I have said before that things always seem to happen in threes, and so it is again. A month or so ago, the Minister of Communications, Amy Adams, released a discussion document on a review of the Telecommunications Act. This is a fundamental look at how the country regulates the communications sector beyond 2020.
A week or two ago she then issued a media statement setting out an inspirational target for future broadband services - of particular note was 50Mbps broadband service for 99% of New Zealanders. At the time many of us, while applauding the aspiration, queried why it had not proceeded and influenced the discussion document. After all, discussing the regulation of the sector without a view of what you are wanting to achieve is cart before horse.

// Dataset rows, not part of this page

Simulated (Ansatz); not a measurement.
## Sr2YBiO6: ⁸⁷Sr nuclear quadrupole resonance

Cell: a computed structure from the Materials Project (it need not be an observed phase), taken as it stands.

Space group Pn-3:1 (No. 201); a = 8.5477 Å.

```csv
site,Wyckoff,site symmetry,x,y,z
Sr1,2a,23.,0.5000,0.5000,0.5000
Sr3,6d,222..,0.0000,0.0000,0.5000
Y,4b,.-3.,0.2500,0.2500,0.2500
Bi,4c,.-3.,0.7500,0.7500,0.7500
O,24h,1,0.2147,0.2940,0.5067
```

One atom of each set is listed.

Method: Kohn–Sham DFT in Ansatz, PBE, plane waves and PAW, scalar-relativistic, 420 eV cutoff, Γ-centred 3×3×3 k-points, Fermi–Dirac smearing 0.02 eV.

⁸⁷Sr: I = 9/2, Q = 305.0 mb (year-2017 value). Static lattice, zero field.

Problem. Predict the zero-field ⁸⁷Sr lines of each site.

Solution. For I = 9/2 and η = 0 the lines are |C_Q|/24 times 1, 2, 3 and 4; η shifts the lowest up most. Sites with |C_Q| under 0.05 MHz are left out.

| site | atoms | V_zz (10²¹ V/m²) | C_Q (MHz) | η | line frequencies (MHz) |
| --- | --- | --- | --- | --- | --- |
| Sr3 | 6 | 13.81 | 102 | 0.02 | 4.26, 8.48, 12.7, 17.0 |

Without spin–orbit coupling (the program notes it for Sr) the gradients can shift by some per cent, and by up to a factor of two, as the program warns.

We have now heard rumours that the Government's proposed Rural Broadband Initiative extension (RBI2) is to be merged with another current telecommunications initiative - the Mobile Blackspots Initiative (MBI). If the rumour is true this, on the face of it, is probably a sensible and pragmatic approach but once again the timing stinks. Rural councils up and down the country have spent a lot of time and doubtless a lot of ratepayer money in responding to a tender process for the RBI2 and MBI. They will feel that the goalposts have been shifted for them.
So what do these three things taken together signal? First, that the Government is belatedly getting its ducks in a row before the Commerce Commission releases its final pricing determination on copper broadband in December. But it is potentially also sending a signal to the Commerce Commission as well. That signal is that New Zealand will have fibre to the premise broadband (FTTP) for the urban and inner-rural 80% of users and mobile or fixed wireless broadband for the remaining rural and remote 19% or 20%.
The Commission, as part of its copper pricing determination, is juggling between which technologies it should price for that last 20% - in effect if there was a blank canvas would a modern telecommunications company deploy copper, fibre or wireless/mobile in the last 20%. Almost everyone (as usual Chorus is the prime exception) believes that wireless/mobile is the only sensible option. Unfortunately, the Commission has to follow the law not what is the most sensible option and there the waters are, as usual, murky at best. A Government signal that it too sees a wireless future for rural broadband might help the Commission see the correct answer through the murk.
A clear delineation between the preferred technologies will have other real benefits for the future. For example, it will be clear that there will be little effective competition to fibre broadband in the 80% area and that the fibre price will have to be regulated. Whereas the broadband price in rural will likely be competitive between wireless/mobile providers and may not need to be regulated. Rural users may well have to pay more for mobile broadband than urban users pay for equivalent fixed broadband services - but they will have the additional benefits of mobility and better a 50Mbps service than the likely default of a 5 Mbps copper service. And of course, if Chorus wished to compete with the mobile operators using its copper or fibre services it would be free to do so but would not need or be able to cross subsidise between its urban and rural customers.
If there is a possible cloud on this rosy picture - it might be the mobile/wireless technology. We have no doubts that future LTE mobile technology will be able to deliver a 50 Mbps broadband services - the question will be though to how many people? Will the service rapidly degrade as more and more customers take it up? Will the operators have sufficient bandwidth/spectrum to accommodate demand and will the temptation then be on operators to manage excessive demand by increasing price?